By Andrew Hammond and Risto Penttilä
It is more than a decade since French President Nicolas Sarkozy declared that “the G20 foreshadows the planetary governance of the 21st century.”
However, the latest G20 summit in Osaka has underlined the significant danger that the forum may wither away as a key multilateral mechanism.
The G20, which accounts for about 90 percent of global gross domestic product, 80 percent of trade and 66 percent of the population, has been a key political force since the turn of the millennium.
When it was upgraded in 2008 from a gathering of finance ministers to one at which heads of state meet, it was supposed to be a step toward more inclusive global leadership of the liberal world order. This has not happened in the decisive way expected.
To be sure, the G20 played a significant role during the 2008-09 financial crisis in preventing the international economy from taking a nosedive into what could have been a new Great Depression.
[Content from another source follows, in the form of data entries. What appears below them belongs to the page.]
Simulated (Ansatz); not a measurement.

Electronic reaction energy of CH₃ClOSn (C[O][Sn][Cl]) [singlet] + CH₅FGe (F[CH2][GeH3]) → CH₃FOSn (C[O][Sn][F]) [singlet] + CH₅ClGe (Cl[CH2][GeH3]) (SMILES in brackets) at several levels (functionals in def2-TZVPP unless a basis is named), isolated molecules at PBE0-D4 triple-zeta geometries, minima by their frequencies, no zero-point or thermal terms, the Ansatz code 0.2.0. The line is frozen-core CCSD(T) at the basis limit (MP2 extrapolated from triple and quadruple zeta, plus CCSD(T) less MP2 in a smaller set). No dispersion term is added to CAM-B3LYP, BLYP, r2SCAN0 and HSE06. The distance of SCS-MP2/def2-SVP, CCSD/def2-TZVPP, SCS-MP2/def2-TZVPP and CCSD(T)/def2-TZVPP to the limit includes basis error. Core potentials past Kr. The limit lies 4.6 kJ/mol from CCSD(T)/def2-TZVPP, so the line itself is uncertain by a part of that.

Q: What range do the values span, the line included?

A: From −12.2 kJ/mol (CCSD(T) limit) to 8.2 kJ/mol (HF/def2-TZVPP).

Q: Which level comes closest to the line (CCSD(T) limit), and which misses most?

The London G20 gathering in 2009 was perhaps the most important summit to date. Yet 10 years later it has largely become a platform for bilateral meetings between world leaders.
Part of the reason is that it has no formal mechanisms to ensure enforcement of agreements by world leaders. But a much bigger issue is the resurgence of great-power rivalries — especially between China and the US, but others too, including Russia.
At the heart of the debates over whether the post-1945, multilateral rules-based international order can be preserved are at least two contrasting conceptions of the future.
Japanese Prime Minister Shinzo Abe has emerged as one of the strongest champions of the rules-based economic order, and liberal democracy itself. He favors multilateralism over bilateral deals, and internationalism over nationalism, at a time of growing political populism.
Take international trade. Under Abe’s leadership, Tokyo has emerged as a strong advocate of the World Trade Organization-led multilateral order driving deals such as the Comprehensive and Progressive Agreement for Trans-Pacific Partnership (CPTPP) and the Japan-EU trade agreement. He would now like the G20 to coordinate monetary cooperation, combat protectionism and set the rules for the 21st-century international economy.
An alternative view is embodied by US President Donald Trump’s approach to the G20. He had no fewer than nine significant one-to-one meetings with key leaders in Japan, including one on Saturday with Chinese President Xi Jinping, underlining his preference for bilateralism.
The Trump team is also promoting a range of bilateral trade agreements, including one with Japan. While Tokyo has embraced this dialogue — in the context of Trump’s sometimes raucous rhetoric about the size of the US-Japan deficit — as an alternative to Washington’s participation in CPTTP, it is not Abe’s preferred option.
Could these two competing visions merge into a coherent whole? Unlikely as this may seem, it could be the last, best hope for Abe and others with a strong attachment to the postwar order.
For this to happen, the “globalists” would have to give up on the grand idea that the world is moving toward a system of “planetary governance,” while the defenders of a bilateral approach would need to give up on the notion that international trade is a zero-sum game.
A potential compromise would be a “multi-bilateral” world order; a network of loosely coordinated bilateral and regional trade deals.
One of the key indicators of whether such a future can be realized could come if Trump and Xi can reach an ambitious, comprehensive and sustainable deal that lasts more than a few weeks or months.
The alternative may be a world hurtling faster toward zero-sum trade relations, with the long-running tantrum between Beijing and Washington descending into a full-blown economic war.
The wider strain that the international trading system is under was illustrated by the latest monitoring report from the WTO, which revealed that the volume of import-restrictive measures introduced by G20 nations from October 2018 to May 2019 was more than 3.5 times the average since May 2012.
Despite this pessimistic picture, it may still be possible to salvage significant, sizable parts of the old, post-1945 settlement. While a “multi-bilateral” trade order would be more complicated and less satisfactory than the status quo, it would be better than the zero-sum world that may otherwise be our fate.